I am guessing 240V your not USA. I am so what I do may not apply as well?


For 12Vdc to 120Vac power I use a cheap inverter, plug the laptop into that with the grid wall wort adapter. Fast easy simple, not most effecient though. For vehicle use you probably don't care about a small loss, I don't, so I do that.


Get a 12V adapter, I use those for some things, mostly the stuff that came with them. If too costly to buy the right one then I use the inverter.


Others can say better how to charge 2 12V batteries seperate than I can. I have done this for 24V inverters in a van or truck. I think I just put diodes on the wires, each battery was charged at 12V from the vehicle but wired to the UPS as 24V. Been along time and I have done other things with like battery isolaters etc.. so maybe I wired something else up, but it worked.

 If you have "OK" but low batteries that won't hold allot of charge this might work, run engine as needed.

 If you can get some cheap batteries and charge seperate like I did, figure out the runtime, you get sit awhile and use the UPS as the power source and just start engine as needed to charge back up, watch the run times.

 Mine was used while driving so I did not worry about it.
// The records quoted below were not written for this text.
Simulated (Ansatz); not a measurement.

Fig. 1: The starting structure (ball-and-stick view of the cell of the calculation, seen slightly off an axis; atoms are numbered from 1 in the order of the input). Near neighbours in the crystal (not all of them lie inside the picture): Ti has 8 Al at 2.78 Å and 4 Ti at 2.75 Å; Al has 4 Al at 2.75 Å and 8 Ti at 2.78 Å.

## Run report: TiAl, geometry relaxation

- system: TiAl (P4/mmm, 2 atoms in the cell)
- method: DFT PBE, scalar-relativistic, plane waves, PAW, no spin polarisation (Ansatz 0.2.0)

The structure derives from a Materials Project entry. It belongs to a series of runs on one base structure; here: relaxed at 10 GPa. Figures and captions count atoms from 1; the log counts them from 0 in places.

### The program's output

Be aware some UPS's may die if just ran on batteries with no load to long. I just fried a cheapo, real cheap, UPS running it on a 12V battery for hours and nothing was even plugged into it! What crap! My other UPS's, larger and better ones, run forever it seems with loads running and never a problem. Maybe that UPS was just bad to begin with??

« Last Edit: September 18, 2007, 04:14:04 PM by (unknown) »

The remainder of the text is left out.